Monday, 4 January 2010
Fun with chicken
I have issues touching raw chicken. I don't like the feel of it, I don't like how it makes my hands feel afterwards no matter how many times I wash them. I don't like the mess it makes on the board or my knives. I really have issues. Unfortunately for me, I happen to like eating chicken. D loves chicken and it's the meat we eat most often. I tend to buy a lot of pre-cut chicken pieces. On the rare occasions that I do have to touch/cut chicken, we keep food grade handling gloves on hand.
When you take my issues into account and add to them the fact D doesn't like dark meat or meat on the bone, we are limited in the kinds of recipes that we can make.
I first handled a whole chicken carcass in June last year after watching George make a roast chicken on Masterchef. We really wanted to try it, so I pushed my distaste aside and learned how to remove the crown from the rest of the chicken. I was reasonably successful, and the roast was awesome, but I haven't tried again.
Over the Christmas holidays I found quite a few recipes I wanted to try that I couldn't work out how to adapt to our oddities, so we bought another whole chicken. There are only two of us, so even a small whole chicken is too large for us so I needed to halve it somehow.
I was watching Bill Granger's Bill's Food on DVD and Bill butterflied a whole chicken. I watched him and thought to myself, I can do that. I was determined. I wasn't even going to use food handling gloves. I got up and fetched the chicken from the fridge and removed it from its rapping and was grossed out. I persevered, washing the carcass under the tap. Calling it a carcass probably isn't helping me overcome my issues.

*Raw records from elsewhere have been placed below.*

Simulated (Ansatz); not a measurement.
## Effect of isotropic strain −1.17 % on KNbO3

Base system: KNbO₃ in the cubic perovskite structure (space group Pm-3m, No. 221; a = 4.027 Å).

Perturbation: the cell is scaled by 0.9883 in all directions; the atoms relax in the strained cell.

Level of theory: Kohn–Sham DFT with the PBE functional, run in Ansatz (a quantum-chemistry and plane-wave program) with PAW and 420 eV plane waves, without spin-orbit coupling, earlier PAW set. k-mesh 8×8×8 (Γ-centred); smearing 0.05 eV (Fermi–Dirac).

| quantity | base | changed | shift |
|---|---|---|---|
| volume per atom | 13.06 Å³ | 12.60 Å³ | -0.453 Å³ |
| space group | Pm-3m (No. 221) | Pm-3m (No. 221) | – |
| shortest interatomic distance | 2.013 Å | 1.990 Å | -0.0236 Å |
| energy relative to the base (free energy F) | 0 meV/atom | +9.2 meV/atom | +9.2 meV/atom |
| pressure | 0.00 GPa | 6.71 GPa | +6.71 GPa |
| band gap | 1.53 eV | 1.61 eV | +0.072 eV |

Anyway, while washing I discovered that the innards were still inside the chicken. Grossed out again. And slightly disturbed that the last chicken we bought was innards free... is it or is it not supposed to have its insides still inside? Still, I removed the innards and carried on. Washing it really REALLY well. After its bath and a patting down with kitchen towel, it didn't feel as gross to touch, so I attacked it with a cleaver. I removed the spine and opened it up (washing the inside again) and then turned it over and flatted it down and then cut it into two halves.
This post is purely because I am so proud of myself for successfully cutting a chicken in half. I know, it's sad, but I am. We won't talk about the number of times I've washed my hands since then or the really weird tight nasty feeling they have. I'll have to keep working on that.